There’s a famous parable, often attributed to a Rabbi Haim of Romshiskok, called the Parable of the Long Spoons that also happens around tables and it goes like this:
One day a man said to God, “God, I would like to know what Heaven and Hell are like.”
God showed the man two doors. Inside the first one, in the middle of the room, was a large round table with a large pot of vegetable stew. It smelled delicious and made the man’s mouth water, but the people sitting around the table were thin and sickly. They appeared to be famished. They were holding spoons with very long handles and each found it possible to reach into the pot of stew and take a spoonful, but because the handle was longer than their arms, they could not get the spoons back into their mouths.
The man shuddered at the sight of their misery and suffering. God said, “You have seen Hell.”
Behind the second door, the room appeared exactly the same. There was the large round table with the large pot of wonderful vegetable stew that made the man’s mouth water. The people had the same long-handled spoons, but they were well nourished and plump, laughing and talking.
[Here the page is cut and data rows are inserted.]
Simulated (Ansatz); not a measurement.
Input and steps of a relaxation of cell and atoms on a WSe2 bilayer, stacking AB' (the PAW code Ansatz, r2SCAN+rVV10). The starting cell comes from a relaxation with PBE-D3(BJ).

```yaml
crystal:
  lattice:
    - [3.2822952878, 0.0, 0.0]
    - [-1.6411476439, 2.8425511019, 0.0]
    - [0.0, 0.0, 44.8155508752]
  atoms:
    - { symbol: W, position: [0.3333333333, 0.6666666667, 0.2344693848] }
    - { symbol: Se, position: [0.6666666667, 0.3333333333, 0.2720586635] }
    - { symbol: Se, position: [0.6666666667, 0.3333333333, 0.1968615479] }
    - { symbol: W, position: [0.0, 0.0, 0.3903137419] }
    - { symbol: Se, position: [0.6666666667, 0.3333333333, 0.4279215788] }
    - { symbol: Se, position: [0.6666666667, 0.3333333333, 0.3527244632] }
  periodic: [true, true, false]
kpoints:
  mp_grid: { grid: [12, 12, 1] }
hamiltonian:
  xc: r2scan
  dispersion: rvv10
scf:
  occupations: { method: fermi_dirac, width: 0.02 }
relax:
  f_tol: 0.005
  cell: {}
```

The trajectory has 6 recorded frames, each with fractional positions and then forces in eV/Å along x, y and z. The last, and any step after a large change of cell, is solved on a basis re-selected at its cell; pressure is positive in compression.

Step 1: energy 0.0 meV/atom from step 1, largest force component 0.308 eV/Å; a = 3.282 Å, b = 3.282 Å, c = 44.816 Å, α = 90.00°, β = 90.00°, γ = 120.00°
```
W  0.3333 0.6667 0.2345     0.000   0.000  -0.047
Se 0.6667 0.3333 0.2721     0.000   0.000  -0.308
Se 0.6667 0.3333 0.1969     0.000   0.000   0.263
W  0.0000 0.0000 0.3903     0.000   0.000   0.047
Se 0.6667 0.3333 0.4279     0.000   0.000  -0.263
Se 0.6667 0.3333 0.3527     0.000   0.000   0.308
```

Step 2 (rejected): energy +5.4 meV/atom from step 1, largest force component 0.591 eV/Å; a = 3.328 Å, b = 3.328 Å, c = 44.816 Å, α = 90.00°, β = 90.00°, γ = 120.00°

The man said, “I don’t understand.”
God smiled. “It is simple,” God said, “love only requires one skill. These people learned early on to share and feed one another. While the greedy only think of themselves…”
Loving God, you’ve gathered us around the table in places of welcome and gifts to share. May we in pulling up a chair, be grateful for the gift Christ shares and willing to share our gifts with others. In Christ our Redeemer’s name we pray, Amen.